But come on.  What's the harm, you ask, of equalized rates?  Well, let's consider the unintended consequences. Instead of having different rates for men and women, there'd be a single rate that would have to be set somewhere in between. Suddenly, those individual policies would become a bad deal for men and a bargain for women.  Men would figure this out and fewer of them would buy policies. On the other hand, women would rush in to this Filene's basement of insurance.  

Result?  Insurers would be stuck with more money-losing policies while watching their profitable customers race out the door. They'd be forced to raise rates to cover their suddenly increased costs, a vicious cycle that would drive even more men away.  How long would it be before the insurers faced a Freddie/Fannie crisis and went to government demanding a bailout?

Robach and Snyderman argued that much of the increased costs associated with the women buying these policies is due to their child-bearing, and that as a matter of social policy we don't want higher insurance rates to discourage women from having children.   Maybe so.  But in such case, let government directly subsidize the cost of child-bearing.  Pushing those costs onto the private sector distorts the market and leads to the kind of negative consequences described above.

Snyderman tried to explain away the fact that insurers charge young men more for auto insurance.  That's based on their "risky behaviors," she asserted, whereas young women are being charged more based simply on increased "access" to health care services.  How can I put his politely?  Baloney.  Insurers aren't Puritans punishing young guys for immorality.  Nor are they baby-hating meanies.  Call it risky behavior or increased access, but to an actuary it amounts to the same thing: higher projected claim costs.
 
We've just had history's costliest lesson in the diastrous consequences of government meddling in markets. But the MSM never learns.

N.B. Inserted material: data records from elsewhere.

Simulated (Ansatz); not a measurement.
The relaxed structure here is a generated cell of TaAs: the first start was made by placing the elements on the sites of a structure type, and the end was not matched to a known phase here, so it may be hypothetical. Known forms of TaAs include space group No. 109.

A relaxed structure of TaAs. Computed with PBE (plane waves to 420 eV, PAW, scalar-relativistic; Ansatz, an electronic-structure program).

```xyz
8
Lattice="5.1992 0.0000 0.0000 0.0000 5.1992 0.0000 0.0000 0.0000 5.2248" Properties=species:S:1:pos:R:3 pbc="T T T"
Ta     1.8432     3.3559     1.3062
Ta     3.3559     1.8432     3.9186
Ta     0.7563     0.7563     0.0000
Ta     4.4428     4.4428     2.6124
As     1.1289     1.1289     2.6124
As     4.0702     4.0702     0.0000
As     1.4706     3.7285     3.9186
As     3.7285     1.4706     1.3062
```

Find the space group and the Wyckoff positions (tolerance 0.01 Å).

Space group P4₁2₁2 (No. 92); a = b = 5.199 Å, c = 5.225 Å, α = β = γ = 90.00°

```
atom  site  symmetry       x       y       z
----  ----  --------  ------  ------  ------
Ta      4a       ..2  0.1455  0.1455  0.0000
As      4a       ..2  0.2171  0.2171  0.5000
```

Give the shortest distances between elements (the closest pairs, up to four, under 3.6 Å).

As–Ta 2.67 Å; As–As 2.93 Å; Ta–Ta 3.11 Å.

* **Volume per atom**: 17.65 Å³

Note: NBC couldn't even seem to keep its numbers straight.  At one point in the segment the claim was made that some women "can pay 140% more."  A bit later, it was asserted that among states that gender rate, some insurers charge a 40-year old woman "up to 48% more."

So which is it: are women paying 140% more, or 48%?  I'm guessing Snyderman meant to say that women are paying "140% of what men pay," rather than 140% more.  But hey, what's a hundred percent among friends when feminism is at stake?